Calls to ban farm conversions to forestry ‘make no sense ...

Calls to ban farm conversions to forestry ‘make no sense and are dangerously jeopardising fight against climate change’

Forest owners are saying the extent of overseas investment in forestry this year is grossly exaggerated.  They say the calls on the government to restrict conversions of farms to forestry are dangerously jeopardising the fight against climate change and New Zealand’s hope of achieving its greenhouse gas emission targets.

Forest Owners Association President Peter Weir, says there is no doubt that the rate of planting forests on poorer quality farmland is increasing.  But he says most of the planting is driven by higher returns from forests than by hill country farming and the planting is being done by New Zealand land owners and not overseas investors.

“Anyone can go to the Overseas Investment Office website and see the approvals for actual purchases of New Zealand farmland for planting.  The total over the past year is a mere 8,600 hectares.  So, claims that the rules for overseas investment in farms for forest planting are ‘totally out of control’ are quite misleading.”

“That 8,600 hectares represents only one-thousandth of the total land in sheep and beef farming for New Zealand.  It’s hardly a takeover as some of the news media are trying to pretend.”

“The value of that land is a fraction of the overseas investment approved in the dairy industry over the past year.  If you look at dairy company sales with Westland Dairy, New Zealand New Milk and Mataura Valley Milk, then you can see foreign investment in our dairy industry in 2019 is nearly four times greater than the forestry total, but without exciting anywhere near the same media obsession,” Peter Weir says.

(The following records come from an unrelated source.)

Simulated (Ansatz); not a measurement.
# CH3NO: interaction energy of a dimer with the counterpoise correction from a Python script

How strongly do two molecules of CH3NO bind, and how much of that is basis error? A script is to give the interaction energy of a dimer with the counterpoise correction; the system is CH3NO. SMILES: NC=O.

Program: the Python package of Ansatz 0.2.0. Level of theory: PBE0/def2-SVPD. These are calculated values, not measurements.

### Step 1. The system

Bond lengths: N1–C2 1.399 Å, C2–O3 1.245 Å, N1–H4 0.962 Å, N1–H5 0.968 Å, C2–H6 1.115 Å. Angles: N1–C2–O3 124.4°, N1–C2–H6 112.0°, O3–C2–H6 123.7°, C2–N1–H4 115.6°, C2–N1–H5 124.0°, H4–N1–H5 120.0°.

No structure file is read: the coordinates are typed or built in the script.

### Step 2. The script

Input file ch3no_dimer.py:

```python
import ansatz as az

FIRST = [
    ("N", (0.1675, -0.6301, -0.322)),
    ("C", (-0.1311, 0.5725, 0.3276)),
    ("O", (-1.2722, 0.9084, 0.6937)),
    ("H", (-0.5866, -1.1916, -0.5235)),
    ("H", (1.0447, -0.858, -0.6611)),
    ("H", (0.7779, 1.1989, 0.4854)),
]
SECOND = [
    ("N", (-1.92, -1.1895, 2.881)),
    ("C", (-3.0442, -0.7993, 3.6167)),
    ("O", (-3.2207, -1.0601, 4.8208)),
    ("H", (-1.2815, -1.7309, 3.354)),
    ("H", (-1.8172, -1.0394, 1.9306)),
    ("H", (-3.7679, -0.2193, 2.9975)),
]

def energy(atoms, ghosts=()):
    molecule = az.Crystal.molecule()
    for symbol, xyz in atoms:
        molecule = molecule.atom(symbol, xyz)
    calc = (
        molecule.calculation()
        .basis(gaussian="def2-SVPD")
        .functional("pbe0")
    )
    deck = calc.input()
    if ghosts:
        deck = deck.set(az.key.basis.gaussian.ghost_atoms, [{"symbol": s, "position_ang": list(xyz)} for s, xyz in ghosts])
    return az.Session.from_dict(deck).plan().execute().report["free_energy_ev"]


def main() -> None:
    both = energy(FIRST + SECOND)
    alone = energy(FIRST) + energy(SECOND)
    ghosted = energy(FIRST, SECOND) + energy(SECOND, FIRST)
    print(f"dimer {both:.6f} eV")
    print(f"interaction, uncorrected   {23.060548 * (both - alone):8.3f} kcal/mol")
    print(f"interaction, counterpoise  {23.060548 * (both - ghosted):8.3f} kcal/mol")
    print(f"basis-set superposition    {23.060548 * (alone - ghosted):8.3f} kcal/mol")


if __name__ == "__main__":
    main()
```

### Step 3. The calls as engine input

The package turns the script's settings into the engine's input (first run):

He says without overseas investment in forestry over the past few years there would hardly be a forest industry worth talking about.

“It was mostly investors from overseas who were prepared to wait a number of years for their investment to mature and see the trees harvested.”

“But that appears to have changed recently.  Farmers are getting out of the price doldrums of wool growing and the modest returns for meat.  For some farmers the economics of sheep and beef production clearly does not add up over the long term.”

Peter Weir says carbon credits also play a part in farmer decisions. 

‘The carbon credits are currently a modest $25 dollars a tonne.  But farmers are apprehensive about the costs of complying with freshwater reform and the adjustment which will be necessary to reduce farm greenhouse gas emissions under the terms which have recently been agreed to with the government.”

“New Zealand has tough greenhouse gas emission targets, and to meet them, large areas of farmland will have to be planted in trees to sequester carbon from the atmosphere.”

“If the government gets spooked into restricting planting trees because of some ill-informed views on the extent of overseas investment, and some equally illusory notions that forestry employs fewer workers, then it would be a step backwards and dangerously jeopardise our ability as a nation to meet emissions targets.

Farm Forestry Association President Hamish Levack says demands on the government to restrict forest planting is a direct attack on farmers themselves.

“Small scale foresters, which usually means farmers with woodlots, are responsible for logging 40 percent of the current harvest.”

“I can’t see how Federated Farmers groups are calling for restricting the rights of many of their own members to plant out their properties, or to sell their farmland to whoever they like to plant forests on part or all of the farm.”

He is also critical of the news media assumption that an expansion of forestry will automatically reduce the workforce.

“The Statistics Department figures comparing workers on farms with workers in forests show there are more forest workers per each thousand hectares.  Indeed, it’s true that the forest workforce is concentrated at harvest, but that makes no difference at all to the year-in-year-out average,” Hamish Levack says.